Speed Limit Settings for Photogrammetry
Speed settings are essential for consistent flights and overlap control in photogrammetry. When we make our 3D scanning examples, we always use various speed limit settings with the consumer DJI drones. We also mention in our reviews that cruise control and speed limits are great features, and DJI was wise to implement them on all recent drones. This blog post will go more in-depth about how we use various speed settings and how they can help you achieve consistent overlap.
DJI drones had different flight modes from the very beginning. At first, we had A P and S modes, which stood for ATTI (altitude), positioning (GPS), and Sport. When the Mavic 2 drones came out, DJI replaced altitude mode with Tripod mode, making the drone fly slowly and smoothly, ideal for more peculiar situations like indoor flying. Later, the Tripod mode became cine, but the speed of the new cine mode increased dramatically. In reaction to this, filmmaker Philip Bloom created a petition, which was highly successful. Then DJI made the last change and added custom speed settings for all modes. Now, the Cine mode can have any maximum speed we desire.
Slowing down your drone makes it easier to control, reducing the chance of hitting something. It is essential in situations where spaces are tight and there are a lot of obstacles. Examples are indoor flights, flying in the woods, under bridges, close to the ground, and many others. For us photogrammetry enthusiasts - precise speed control with numbers means we can achieve proper overlap between consecutive photos, which is one of the fundamental requirements for successful 3D scans.

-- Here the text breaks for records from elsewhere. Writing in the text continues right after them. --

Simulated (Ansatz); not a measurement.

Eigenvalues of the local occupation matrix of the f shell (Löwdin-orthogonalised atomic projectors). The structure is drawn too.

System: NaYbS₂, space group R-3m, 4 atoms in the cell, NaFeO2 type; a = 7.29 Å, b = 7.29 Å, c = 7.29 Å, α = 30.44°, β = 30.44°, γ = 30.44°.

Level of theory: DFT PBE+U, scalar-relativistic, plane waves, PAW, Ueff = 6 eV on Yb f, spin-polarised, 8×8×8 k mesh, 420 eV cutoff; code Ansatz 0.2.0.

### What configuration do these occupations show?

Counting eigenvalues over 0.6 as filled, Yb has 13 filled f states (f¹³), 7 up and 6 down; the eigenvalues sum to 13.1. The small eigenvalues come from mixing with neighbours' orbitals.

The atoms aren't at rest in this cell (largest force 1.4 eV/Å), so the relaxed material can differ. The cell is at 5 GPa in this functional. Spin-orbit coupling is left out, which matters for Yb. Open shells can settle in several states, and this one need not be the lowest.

We must consider two other variables before setting our speed - photo interval and flight altitude. These are easy to control with a drone. Photo interval is a setting for interval shot or hyperlapse modes anywhere from 2 to 10 seconds. Altitude is how high you choose to ascend before starting the mission. The app permanently displays the approximate current flight height above the take-off point.
We can calculate the required speed for the desired overlap by knowing these variables. We always recommend 80 percent overlap for all photogrammetry missions. You can get a precise speed value for your drone using our photogrammetry calculator. Save the calculator to your personal Google account and enter your data as required. But if you need a quick and rough estimation, we prepared a table to achieve 80 percent overlap. This table will help you to get a speed value in meters per second for the standard 1x camera on your drone:
Hyperlapse vs. Timed Shot
We always recommend the technique used in our manual nadir photogrammetry article, which involves flying in a grid pattern at a constant speed. When we wrote that article - there were no such capabilities for setting the speed limit. Hence, the speed depended on the pilots' ability to steady the sticks. Now, we need not think about that and push the control stick to the maximum with the speed set precisely in the app.
It makes manual aerial photogrammetry even more accessible and more consistent for everyone. To limit our speed and take photos, we have two approaches:
1. Timed shot photo capture and a global maximum speed setting for the Cine flight mode.
2. Free hyperlapse capture mode with a speed limit set in the hyperlapse interface. This limit is set for each hyperlapse shot individually.
You can get similar results with both approaches, but the hyperlapse shooting mode has a few caveats. First, the maximum speed for all hyperlapse modes is 3 meters per second. So, if you are flying high and require a higher speed - this may not work. Second - you will have to wait until the drone completes the video from the photos you have taken before shooting anything else. And finally, hyperlapse modes do not limit the ascent or descent speed of the drone.
Keeping this in mind, we recommend using timed shot capture mode and flying regularly with a fixed speed limit for all grid-like missions. Hyperlapse mode is the most useful in orbital capture, and it is how we create most of our orbital scans because timed shot capture is not available during subject tracking POI mode (for some inexplicable reason).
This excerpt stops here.